My role is described as Presbytery Minister Wellbeing, and I will be working with Ministers and Pastors, Congregations and Faith Communities, to guide them in their development and growth and support their leadership in their communities. I am charged to provide pastoral care, leadership development, and other training. There is a significant administrative component in the position. Despite this (or because of this?), I am looking forward to what this role will set before me.

Andrew has been called to serve as Presbytery Minister Congregation Futures, working with Congregations and Faith Communities, Pastors and Ministers, to empower their spiritual life, develop missional capacity, strengthen missional leadership, and build strong missional networks across the region. We are already working closely, and look forward to a constructive collaboration over the time ahead.

In the Service of Induction on 21 February 2020, we were privileged to have the President of the National Assembly, Dr Deidre Palmer, preach a thoughtful and stirring sermon. She focussed on the call to serve embedded in Luke 4:16-30 and the prayer of hope expressed in Psalm 13. What follows are the words that I offered in response at this service.

*********

Co-Chairpersons, President, colleagues and friends, I thank you for your welcome. I am pleased to be in Canberra, here because Elizabeth was called by God through the church, to the right place at the right time, to be minister of the Tuggeranong Congregation. We are very content to be here. The cats are contented, and after a year in our house, the veggies are growing abundantly.

Maisie, Felix, and Fearghal, settled into life in Canberra

I am grateful for the support and encouragement that I have received as I have undertaken the slow and extended process, over the last year, of working my way into this role of Wellbeing within your Presbytery.

I come with a commitment to support and serve the leadership of our 29 congregations, both lay and ordained; to equip and encourage the whole people of God in order that together we might be faithful followers of Jesus; and to work to strengthen the mission and ministry that is undertaken by our congregations and faith communities.

In a world where a mother and her children can be incinerated by an act of savage fury, we need the Gospel of God, which invites us to value others deeply and to share with others in the depths of pain …

In a world where barriers are built and walls reinforced, where borders are patrolled and security is intensified, where fear and distrust leads us to keep at bay those who are perceived as different, foreign, strangers, we need to live out the Gospel of welcoming acceptance, so that we may no longer be strangers to one another …
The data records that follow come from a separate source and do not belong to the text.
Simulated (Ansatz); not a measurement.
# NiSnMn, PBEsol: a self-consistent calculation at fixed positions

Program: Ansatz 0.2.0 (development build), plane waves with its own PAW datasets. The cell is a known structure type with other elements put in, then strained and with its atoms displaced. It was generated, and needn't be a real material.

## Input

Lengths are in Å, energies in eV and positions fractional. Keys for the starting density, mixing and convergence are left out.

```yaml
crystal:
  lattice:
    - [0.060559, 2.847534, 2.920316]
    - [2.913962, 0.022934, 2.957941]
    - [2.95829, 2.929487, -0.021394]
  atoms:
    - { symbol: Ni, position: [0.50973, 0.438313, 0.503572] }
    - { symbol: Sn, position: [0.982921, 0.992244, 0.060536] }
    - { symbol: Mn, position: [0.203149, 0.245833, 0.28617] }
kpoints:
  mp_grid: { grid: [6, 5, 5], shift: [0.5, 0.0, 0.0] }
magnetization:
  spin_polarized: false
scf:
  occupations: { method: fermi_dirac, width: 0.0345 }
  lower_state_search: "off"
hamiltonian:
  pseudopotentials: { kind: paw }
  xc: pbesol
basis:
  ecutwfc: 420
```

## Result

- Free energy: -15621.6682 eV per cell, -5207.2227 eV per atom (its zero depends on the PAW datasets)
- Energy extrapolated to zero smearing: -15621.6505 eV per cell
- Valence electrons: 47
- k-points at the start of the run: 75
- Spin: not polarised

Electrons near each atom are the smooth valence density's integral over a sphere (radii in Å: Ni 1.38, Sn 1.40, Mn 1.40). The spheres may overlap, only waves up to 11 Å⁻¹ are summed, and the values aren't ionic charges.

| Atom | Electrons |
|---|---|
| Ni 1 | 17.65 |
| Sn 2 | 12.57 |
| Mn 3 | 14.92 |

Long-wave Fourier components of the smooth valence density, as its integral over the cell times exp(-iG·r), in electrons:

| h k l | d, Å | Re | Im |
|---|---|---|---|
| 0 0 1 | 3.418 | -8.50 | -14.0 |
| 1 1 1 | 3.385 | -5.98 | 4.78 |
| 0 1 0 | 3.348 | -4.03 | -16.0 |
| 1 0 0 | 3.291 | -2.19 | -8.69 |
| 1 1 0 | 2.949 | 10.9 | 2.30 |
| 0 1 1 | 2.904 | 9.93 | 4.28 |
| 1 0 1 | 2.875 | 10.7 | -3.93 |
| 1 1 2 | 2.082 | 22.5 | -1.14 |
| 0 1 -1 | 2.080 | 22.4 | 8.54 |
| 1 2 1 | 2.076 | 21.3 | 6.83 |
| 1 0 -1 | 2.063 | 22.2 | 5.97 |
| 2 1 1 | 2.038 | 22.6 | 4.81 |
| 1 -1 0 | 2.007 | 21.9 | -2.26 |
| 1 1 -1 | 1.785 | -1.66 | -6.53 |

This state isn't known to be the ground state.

In a world where stereotypes are promulgated and intolerance of difference and diversity in personal identity is growing, we need to reinforce that the Gospel in which we stand calls us to value diversity, love everyone, and work together to strengthen the common good in society …

In a world where land is taken, communities are neglected, the voices of Indigenous Peoples are silenced and their peoples and communities are marginalised, we need to live by our covenant commitment to honour and respect them, to listen and share with them, to seek a destiny together with the First Peoples of this continent and its islands …

In a world where vested interests cajole and threaten, pouring money into supporting ventures which continue to inflict damage on the environment and destroy ecosystems, we need the Gospel of renewal and reconciliation for the whole creation …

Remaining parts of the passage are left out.